Not a word of this, however, adds up to the central recognition that humour exists, or matters. Either the bearers of Testament, Old and New, couldn't contrive a grin between them, or the thought never occurred to them because religion itself is so deadly earnest. Does the George Bush who makes knockabout after-dinner speeches keep any of that perspective when Pat Robertson or Jerry Falwell starts born-again sermonising? Is there a trace of light or shade when the new Pope tears into the "clots of callousness" destroying family life? Where, just over the Muslim divide, can any flicker of wry reflection be found as demonstrators die over a few paltry cartoons?

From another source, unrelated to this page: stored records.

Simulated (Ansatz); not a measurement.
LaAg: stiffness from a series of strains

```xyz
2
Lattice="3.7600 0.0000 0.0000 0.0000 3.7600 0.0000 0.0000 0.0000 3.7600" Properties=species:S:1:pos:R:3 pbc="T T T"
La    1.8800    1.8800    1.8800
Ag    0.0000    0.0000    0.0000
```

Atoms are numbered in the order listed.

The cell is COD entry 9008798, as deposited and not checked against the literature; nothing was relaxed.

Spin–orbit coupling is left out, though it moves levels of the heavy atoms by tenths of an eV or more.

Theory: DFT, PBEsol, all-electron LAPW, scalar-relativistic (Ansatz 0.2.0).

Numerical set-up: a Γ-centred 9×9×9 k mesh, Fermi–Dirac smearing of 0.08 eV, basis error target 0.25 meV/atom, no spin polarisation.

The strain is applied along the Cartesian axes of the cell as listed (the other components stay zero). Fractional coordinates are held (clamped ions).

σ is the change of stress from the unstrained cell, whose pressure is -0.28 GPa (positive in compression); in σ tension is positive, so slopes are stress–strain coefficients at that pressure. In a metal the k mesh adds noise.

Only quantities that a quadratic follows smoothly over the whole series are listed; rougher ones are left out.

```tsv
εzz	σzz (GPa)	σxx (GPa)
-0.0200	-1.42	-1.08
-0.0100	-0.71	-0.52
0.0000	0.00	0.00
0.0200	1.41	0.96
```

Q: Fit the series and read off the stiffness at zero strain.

If life is so unrelentingly serious, why did God give us a sense of humour in the first place? Why does he never mention it, or instruct us as to what it's for? We can excavate for ourselves, as Muriel Spark did, uncovering new mines of Catholic wit after her conversion, but it's a solitary mission: it stands to one side of how the church preaches, it finds no sustenance in scripture. Hellfire, damnation, evil and devilry ... They're all there, along with tolerance, understanding and the rest, in sermons of now and long ago. But the ability to smile, to shrug, to see the absurd as clearly as we're told to see the apocalyptic? That's the missing link. Not many jokes. So we have to write them for ourselves.